Deep in the Heart o' Texas

I finished another two weeks on the road on another agricultural project, as I did last spring. This time I was in Texas - and deep in Texas - west of Austin and north of San Antonio in an area known as the Texas Hill Country. I hadn't driven through Austin since 1981, when I used to visit my friend Mark there while living in Houston.

The Alvino Rey Orchestra

The stars at night were big and bright.

(More to come...)

The soil, though, was quite different than what you find in the Midwest. Here's the field where we ran equipment tests. People who lived nearby told me it had been a cotton field last year.


The white spots in the dirt are small stones (palm-sized, not gravel). I heard this is pretty common, even in well-worked fields. The color in this image is pretty accurate: the soil's not the rich, loamy black you see in Iowa, Illinois and Indiana.

Most of the surrounding countryside is hilly and the soil there seeme to be mostly stone and calichi. It didn't look like very promising farm country to me -- but I'm a city boy, so what do I know? I'd guess that most of the agriculture in the area involves raising livestock. I saw quite a few cattle, grazing among the prickly pears.

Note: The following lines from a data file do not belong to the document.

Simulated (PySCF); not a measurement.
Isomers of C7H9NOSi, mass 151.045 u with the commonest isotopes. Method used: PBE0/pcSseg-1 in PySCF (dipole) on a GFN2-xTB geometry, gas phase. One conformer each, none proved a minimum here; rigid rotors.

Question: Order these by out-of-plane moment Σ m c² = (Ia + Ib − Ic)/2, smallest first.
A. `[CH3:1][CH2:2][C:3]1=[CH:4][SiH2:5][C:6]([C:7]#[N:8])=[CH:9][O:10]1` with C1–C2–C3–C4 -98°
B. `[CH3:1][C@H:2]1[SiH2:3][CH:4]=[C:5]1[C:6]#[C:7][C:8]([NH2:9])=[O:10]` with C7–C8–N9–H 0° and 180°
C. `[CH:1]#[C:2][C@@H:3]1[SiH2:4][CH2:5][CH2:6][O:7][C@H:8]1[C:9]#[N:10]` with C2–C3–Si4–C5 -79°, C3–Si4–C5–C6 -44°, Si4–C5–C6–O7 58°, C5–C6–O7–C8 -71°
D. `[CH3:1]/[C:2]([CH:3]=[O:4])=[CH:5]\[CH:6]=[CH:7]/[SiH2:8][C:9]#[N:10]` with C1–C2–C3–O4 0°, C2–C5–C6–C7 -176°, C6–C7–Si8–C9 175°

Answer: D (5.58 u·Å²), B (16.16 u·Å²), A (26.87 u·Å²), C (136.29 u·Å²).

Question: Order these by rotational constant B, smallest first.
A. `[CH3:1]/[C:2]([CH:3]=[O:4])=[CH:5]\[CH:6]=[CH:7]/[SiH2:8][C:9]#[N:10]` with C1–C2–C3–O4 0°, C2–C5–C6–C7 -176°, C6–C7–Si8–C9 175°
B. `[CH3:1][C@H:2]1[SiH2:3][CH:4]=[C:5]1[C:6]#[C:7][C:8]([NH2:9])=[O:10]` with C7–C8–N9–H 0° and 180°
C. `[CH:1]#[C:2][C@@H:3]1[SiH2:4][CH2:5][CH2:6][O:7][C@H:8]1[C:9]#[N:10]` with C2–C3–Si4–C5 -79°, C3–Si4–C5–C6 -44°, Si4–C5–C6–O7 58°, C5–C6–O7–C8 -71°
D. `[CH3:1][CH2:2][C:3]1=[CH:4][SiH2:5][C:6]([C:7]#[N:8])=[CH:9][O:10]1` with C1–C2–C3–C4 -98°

And I saw more white-tailed deer than I could count. But they were small; two or three of them might weigh as much as a single Missouri white-tail. It was pretty funny to see a six-point buck with a body the size of a large dog's.

This year's agricultural venture wasn't the big production that last year's was, for several reasons. There were a lot of long days but there wasn't any roadtrip part to this tour. The traveling part will come later and I don't expect to see much of it myself (assuming my prep work went as well as I think it did). I did get to see some of the people I worked with last spring, though, and I met several new folks.

One of the guys on the project brought me a jar of Kinky Friedman's Politically Correct Salsa after I wore my Kinky-for-Gov t-shirt one day. (Thanks, Allen.) Part of the money from sales of Kinky's salsa goes to the Utopia Animal Rescue Ranch and there's a legend on the label reading: Money can buy you a fine dog, but only love can make him wag his tail. There's your thought for the day, animal lovers.

My base of operations this trip was a the biggest little town I've ever seen, a place called Fredericksburg. As you might guess from the name, many of the residents are descended from German immigrants. The local Chamber of Commerce makes much of this heritage and touts the area as a vacation and retirement spot. It's common to see references to 'Opa' and 'Oma' which, I gathered, are German terms for 'Grandpa' and 'Grandma'. I saw "Opa's sausage" on a menu and "Oma's Cake Kitchen" is a local bakery.

The C-of-C has been pretty successful in its efforts. The signs at the city limits say Fredericksburg has a population of 8900, or 1000 fewer than Monmouth, Illinois where I was last May. But the contrast between Fredericksburg and Monmouth could hardly be more marked. For example, I don't know how many restaurants are in Fredericksburg, but I couldn't visit them all during my two-week stay. In Monmouth, I could have visited every restaurant in town in a week. Fredericksburg looks like a town of 25,000 to 30,000. It even has a fairly respectable microbrewery called The Fredericksburg Brewing Company. Their dark was pretty good -- though a little too 'hoppy' for my taste.

I met a guy named John where I was working and he told me that while Fredericksburg itself isn't very big, there are many retirees living in the surrounding county and that they're the ones who provide the demand for the businesses in Fredericksburg. In this vein, I heard that this town of 9000 has four nursing homes.

It looked to me like Fredericksburg would be a nice place to spend a week or two in April. But I wouldn't want to be there in August.